OPINION: Stop hyping ‘post-Soviet’ culture, ok?

Lifestyle
DANIEL CHALYAN
‘Post-Soviet’ terminology is useless as a cultural descriptor, but certainly useful for making money...

Ever since the breakup of the Soviet Union, two political entities have been at odds over how to slice up the pie that is the former Eastern bloc - a loose conglomeration of 29 countries (depending on who’s counting) that once fell under Soviet ideology. On one side was Russia - the inheritor state. On the other - the later-formed European Union, a new superstate and U.S. ally intent on tightening its grip on the political and military space around Russia – usually with democratic reforms as a pretext, and with a view to preventing a possible Soviet resurgence.

However, nothing happened: Latvia, Lithuania, Estonia and others remain intact; the Soviet Union is still dead; and NATO is still encircling Russian territory with bases. Business is good.

Not just figuratively. The post-Soviet (postmodern) art trend is booming. The mystique of a resurgent USSR has proven very lucrative - at times reinforcing it, at others, feeding on it. It is essentially a collage of Soviet-inspired aesthetics and motifs dedicated to living in a country that had once suffered under socialist rule. There are no set thematic borders. What once used to be confined to tasteful brutalist ruin porn is now a huge worldwide trend, one that is full of young people ‘dealing’ with a past they’ve never even lived in.

That's not to say that countries of the former Eastern bloc don’t have their own sense of identity. But some forces appear to be milking the feeling of being trapped forever in a Soviet past for all its worth. Enter the term ‘New East.’

‘New East’? Weren’t we just discussing ‘post-Soviet’?

Hip culture news portals, such as the The Calvert Journal, have popularized the term so they could study the interactions of the former Eastern bloc with its past, but do so in a more sensitive way: “We… began using the phrase 'New East' to provide a more neutral and forward-thinking way of describing the region we cover,” The Journal writes. “The [reason], perhaps, is precisely because it’s awkward, or provocative. 'New East' lacks the relativity of 'post-Soviet,' the implication that, even if we resent the fact, there are parallels and links to be drawn between states and peoples that are sometimes bitterly divided.”

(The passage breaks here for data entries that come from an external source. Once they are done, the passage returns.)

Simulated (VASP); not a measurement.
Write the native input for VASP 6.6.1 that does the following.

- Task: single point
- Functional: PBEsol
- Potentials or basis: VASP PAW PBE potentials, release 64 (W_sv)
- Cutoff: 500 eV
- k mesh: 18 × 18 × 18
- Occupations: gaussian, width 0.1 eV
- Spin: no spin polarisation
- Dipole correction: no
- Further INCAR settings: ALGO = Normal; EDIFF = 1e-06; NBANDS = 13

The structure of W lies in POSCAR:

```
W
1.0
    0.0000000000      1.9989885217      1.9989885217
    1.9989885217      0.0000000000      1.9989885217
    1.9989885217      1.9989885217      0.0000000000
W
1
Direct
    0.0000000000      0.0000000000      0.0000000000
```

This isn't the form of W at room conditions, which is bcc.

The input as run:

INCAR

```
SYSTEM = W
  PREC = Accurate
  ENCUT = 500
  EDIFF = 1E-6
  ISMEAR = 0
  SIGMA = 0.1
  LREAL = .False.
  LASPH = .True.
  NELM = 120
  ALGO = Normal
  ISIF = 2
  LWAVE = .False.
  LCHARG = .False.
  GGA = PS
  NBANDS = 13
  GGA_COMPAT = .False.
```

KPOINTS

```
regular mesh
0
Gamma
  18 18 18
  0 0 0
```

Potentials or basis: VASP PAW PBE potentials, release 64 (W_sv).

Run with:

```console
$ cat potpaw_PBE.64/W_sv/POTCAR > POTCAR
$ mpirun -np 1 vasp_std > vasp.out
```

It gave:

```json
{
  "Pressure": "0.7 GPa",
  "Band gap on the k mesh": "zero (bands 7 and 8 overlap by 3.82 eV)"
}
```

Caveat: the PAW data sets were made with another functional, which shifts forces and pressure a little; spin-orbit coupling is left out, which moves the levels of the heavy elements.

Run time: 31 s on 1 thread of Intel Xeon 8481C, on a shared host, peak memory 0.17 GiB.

In practice, New East art appears to be an attempt to embody the feeling of listlessness that seems to exist in places with residual traces of socialism – in institutions, city planning, fashion sense, manners, derelict buildings and so on. 

I have two potential issues with this. On the one hand, the above doesn’t build on actual culture – just appropriates and repackages it. Second, the New East is an even more vague term. If, in the case of post-Soviet, there were “parallels and links” to be drawn between the countries, we now lose that “relativity.”

The apple of the New East did not fall far from the tree of the post-Soviet in one sense. Both embrace the never-ending liminality of its young heroes. The content of what you produce matters less than the emotion behind it: sweaters with hammer and sickle symbolism? Good. Photos of abandoned factories? Great. A musical piece in the style of London Garage, but inspired by the industrial grayness of the city of Norilsk? Even better!

There is a beautiful photography style that focuses on brutalist war monuments or abandoned industrial spaces, but it has to share the stage with 20-year-olds printing ‘whimsical’ Karl Marx t-shirts.

In one example, Russian electronic music producer InLensk (Gena Volgarev) has a track about his native village, Lensk. The piece is meant to recreate his experiences “through the prism of urbanism, through a constant stream of sounds, glitch and drums… as if I am recalling the echoes of my memory in a city enveloped within a rapid torrent of information,” according to an interview with the Journal 

The music is quite well-produced, but is the ‘New East’ a necessary descriptor? This is pure break-core/electronica. The man could have easily been from London.

Elsewhere in Moscow, a girl-fronted band literally translated as ‘None of Your Business’ does a show at the annual Afisha Picnic. The band is visually very whimsical, very Yeltsin-era in their photo shoots: tinted jeeps, leather, a leopard-print fur coat, factory smoke in the back and various Gorbachev-era embellishments. A Roland SH-101 analogue synthesizer completes the appearance, indicating that you’re listening to an ‘80s synth band.’ 

There are also photographers of all shapes and sizes: 20-year-olds who capture faded, over-exposed shots of abandoned Soviet-era swimming pools and similar stuff stripped of context. All of this is an homage to brutalist architecture photography, which, indeed, has something educational to offer, when properly annotated.

Conclusions

If the post-Soviet fetish were described for what it was, it would be dubbed ‘cultural appropriation’ by American liberals. It certainly fits the loose definition: borrowing, subverting or inverting cultural elements for the sake of drawing your own narrative.

According to The Calvert Journal, the new and improved ‘New East’ is important for “focusing in on shared details while keeping the broader global picture in mind.” In other words – it’s important for countries like Latvia, Estonia, Poland - as well as Russia - to be taken on their own merit, as non-Soviets. But we must also allow them to warp the past for art’s sake.

The Journal claims they would all like to move on with the business of reformulating their identity without the ‘Soviet Union’ breathing down their neck, but I’ll wager that nobody is in a hurry to do so. The times we live in are generally marked by a departure from systems of meanings, whatever they may be. 

And I’m not convinced that modern people have enough of a spine to reformulate their respective outlooks. The world is too preoccupied with identity politics. Who would look at your black-and-white photos if you suddenly stopped framing them as an attempt to deal with a Soviet past? And that's to say nothing of the world of European high fashion, with its tattooed Russian mafia chic. Looks like we’re in it for the long haul.